Schroders launches ILS life fund; Lohmann mulls effect of buffer clauses
Asset manager Schroders is close to fully launching a new fund dedicated to life insurance-linked securities (ILS), according to industry veteran Dirk Lohmann, the CEO of Secquaero, the fund manager 50.1 percent-owned by Schroders.
The fund and mandates being launched are Schroder funds managed by Schroders. Secquaero will be Schroders’ exclusive adviser on ILS investment strategies.
Lohmann said the fund has commitments from a number of investors and some deals in the pipeline. He expects the fund to be up and running by the end of October.
He believes demand for this form of risk transfer is growing as large insurers and banks with sizeable books of this long-tail risk on their book seek to monetise the future value of such blocks of business now and free up capital.
Such is the size and complexity of many of these deals, only a small number of the biggest reinsurers currently participate in this market. And some of these players are increasingly wary of taking too much of a concentration of this risk.
This means that there could be a role for investors from the capital markets to participate in this space, via funds such the one Lohmann is launching.
“This could be alongside reinsurers or by doing standalone deals. The very big deals tend to go out to tender and we will make our interest known in this but we have some smaller deals that we have originated ourselves.”
This new fund will complement the other funds managed by Secquaero, which include funds that invest in short tail risk including collateralised reinsurance and ILS in Europe and globally.
Lohmann said he believes that losses from Harvey and Irma will be an interesting test for the market but, as things stand, they will inflict a “flesh wound” on the industry as opposed to anything more serious.

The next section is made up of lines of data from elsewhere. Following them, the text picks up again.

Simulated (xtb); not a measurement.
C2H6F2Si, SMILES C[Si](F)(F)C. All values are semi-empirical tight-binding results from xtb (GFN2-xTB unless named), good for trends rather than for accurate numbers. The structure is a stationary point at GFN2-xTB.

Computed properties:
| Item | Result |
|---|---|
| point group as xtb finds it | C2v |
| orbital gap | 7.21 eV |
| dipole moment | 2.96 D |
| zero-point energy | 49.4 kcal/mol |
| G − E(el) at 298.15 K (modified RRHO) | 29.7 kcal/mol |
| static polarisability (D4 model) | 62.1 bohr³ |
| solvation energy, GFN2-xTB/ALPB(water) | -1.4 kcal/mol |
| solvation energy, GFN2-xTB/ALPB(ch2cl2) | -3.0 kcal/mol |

He believes there may be a small number of investors who entered the market seeking yield and “may not have been prepared for the volatility”, but these will be in the minority.
“Most investors we have spoken to think this could be a good time to reinvest in the market,” he said.
He added that an interesting aspect of the recent losses will be the way so-called buffer clauses contained in the contracts on collateralised deals respond, and what this could mean for available capacity.
A buffer clause is essentially a mechanism by which an early loss estimate on a policy is multiplied by a pre-agreed percentage to account for the fact that eventual losses could be much higher. Based on this calculation, a reinsurer or fund is compelled to leave the collateral in the structure for a pre-agreed period while final losses are agreed. This can be as long as three years in the case of earthquake claims, and two years for wind.
These clauses could mean that a large amount of collateral becomes tied up in the aftermath of a large catastrophe, even though much of it may never be used to pay a claim. This could restrict the capacity available to the market in the aftermath of a loss event, affecting pricing and potentially meaning that more new capital needs to be found by the market than expected.
“That could take a lot of existing capacity out of the market and fresh money would then need to be found. The question is to what extent this will happen and what both investors’ and cedants’ appetites will be like after a big loss. There could be more demand from cedants,” Lohmann said.